When British housing association London & Quadrant needed a £100-million ($132-million) loan last year, its bank offered something unusually generous: a discount on interest if L&Q met an annual target of helping 600 unemployed residents find work.

Eight months later, L&Q, which builds and rents out affordable housing in London, is already more than 75 per cent of the way there, putting it on course to unlock savings from its lender, BNP Paribas.

While its hard to imagine the world’s profit-driven banks offering incentives for doing good, corporate lending tied to some measurable sustainability metric such as cutting emissions or reducing food waste surged eight-fold in 2018 to $36.4 billion, according to Bloomberg NEF.

Is there a catch?

There always seems to be a catch in finance, and while this time is no different, it may be more palatable. The fact is that people are now investing more than $23 trillion in socially-responsible ways, according to the Global Sustainability Investment Alliance, and lenders can’t ignore them if they want to stay relevant.

“If this catches on, it is going to be the next big investment opportunity,” said Kajetan Czy, the programme director for sustainable finance at the University of Cambridge’s Institute for Sustainability Leadership. Banks need to adapt to this new suite of opportunities this shift creates.

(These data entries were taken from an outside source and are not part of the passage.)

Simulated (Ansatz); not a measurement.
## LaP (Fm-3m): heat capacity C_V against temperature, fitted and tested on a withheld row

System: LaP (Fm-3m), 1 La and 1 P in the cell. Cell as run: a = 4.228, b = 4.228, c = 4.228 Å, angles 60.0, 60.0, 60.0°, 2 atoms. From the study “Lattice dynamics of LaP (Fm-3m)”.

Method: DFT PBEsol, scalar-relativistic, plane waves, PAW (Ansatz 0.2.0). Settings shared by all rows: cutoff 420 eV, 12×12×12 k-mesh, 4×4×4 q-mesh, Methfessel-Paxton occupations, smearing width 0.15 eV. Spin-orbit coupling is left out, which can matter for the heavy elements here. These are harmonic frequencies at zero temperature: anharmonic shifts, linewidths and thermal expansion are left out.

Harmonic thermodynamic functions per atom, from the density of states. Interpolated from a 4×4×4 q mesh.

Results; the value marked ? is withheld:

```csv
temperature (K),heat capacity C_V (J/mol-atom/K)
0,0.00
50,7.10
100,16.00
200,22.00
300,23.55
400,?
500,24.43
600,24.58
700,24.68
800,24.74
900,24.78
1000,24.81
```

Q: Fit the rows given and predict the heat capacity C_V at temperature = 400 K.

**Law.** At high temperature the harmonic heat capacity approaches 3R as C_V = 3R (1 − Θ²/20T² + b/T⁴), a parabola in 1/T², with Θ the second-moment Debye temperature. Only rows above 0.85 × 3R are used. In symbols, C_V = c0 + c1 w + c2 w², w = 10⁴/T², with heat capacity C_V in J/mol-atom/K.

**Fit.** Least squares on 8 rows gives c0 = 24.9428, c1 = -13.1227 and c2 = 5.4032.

In a few years, banks that fill their loan books with so-called positive-incentive deals could be better placed to not only attract clients, like sustainability conscious millennials, but also lower funding costs.

ESG game plan

That’s because loans tied to what the industry refers to as ESG (environmental, social, and governance) usually go to companies that have track records of profitability and debt repayment. L&Q, for one, has an A3 rating at Moody’s Investors Service and other borrowers such as Belgian chemicals giant Solvay, French food company Danone, hotel operator Accor and Thames Water are all investment grade.

“Sustainability topics are increasingly included in conversations with clients,” said Cecile Moitry, the Paris-based sustainable finance director at BNP Paribas, which was involved in at least 10 such deals last year.

Up until now, banks have dabbled in “responsible banking” only symbolically. For more than a decade, they have arranged green bonds and green loans, used by companies to raise cash for environmental projects. But even last year’s $182-billion of green debt sales paled in comparison to over $6 trillion in global bond issuance.

That said, the new style of ESG lending that took off in 2018 could be a game changer, according to Dan Shurey, who leads Bloomberg NEF’s green and sustainable finance research. In just one year, these loans led the 26 per cent increase in sustainable debt fund-raising to a record $247 billion.

By allowing companies to use the cash raised for anything they want, ESG lending resolves one of the key issues preventing broader adoption of green bonds and greens loans. It’s the pricing of the facility, not the money itself, that’s tied to a socially-responsible objective.

“An explicit price advantage was always the missing piece for green bonds,” said Shurey, who predicts volumes of ESG loans in 2019 will vastly surpass 2018. Incentives for corporate borrowers are key for scaling the market.

At the start, the interest rates on ESG loans look a lot like standard ones might. Then the rate changes depending on how well the company performs against its annual sustainability target. Meet the goal, interest rates drop. But miss the target, and they go up. Pricing details of these loans are not usually disclosed, so it’s hard to gauge how big of an incentive they offer to companies.

Still the grand scheme

Sustainable lending is still tiny in the grand scheme of finance, accounting for only 7 per cent of the $507 billion of company loans in Europe last year. Its share is even smaller in the $1.2-trillion US corporate loan market, although some big deals such as the $3.5-billion ESG financing San Francisco-based warehouse developer Prologis signed in January are putting ESG on the map.

There are hurdles to more mainstream adoption, such as the lack of agreement on how to objectively gauge a company’s social responsibility. While some loans are tied to a measurable metric, or key performance indicator (CO2 emissions), others rely on ratings from one of more than a dozen agencies, including MSCI, Sustainalytics, RepRisk and the ISS Environmental & Social QualityScore.

Problem is, the scoring methods aren’t consistent. In July, US think-tank American Council for Capital Formation released a critical report after finding a correlation of 0.32 between the sustainability ratings of MSCI and Sustainalytics on companies in the S&P Global 1200 Index. By comparison, credit ratings of Moody’s and S&P Global Ratings are 0.90 aligned, it said.

“This is a new world for most financiers and treasury teams,” said Peter Elleman, the managing director for loan markets at ABN Amro in London, which is now lending in this space. He said having proof of a company’s social responsibility is a good indicator of good governance and, hence, likely lower credit risk.

Whether ESG lending ends up being a breakthrough in sustainable finance or a temporary fad, companies like the idea of extra cash. London utility Thames Water raised a £1.4-billion five-year loan in December tied to its Global Real Estate Sustainability Benchmark rating. Any interest savings will go to its charitable fund, which donates to causes related to water and the environment.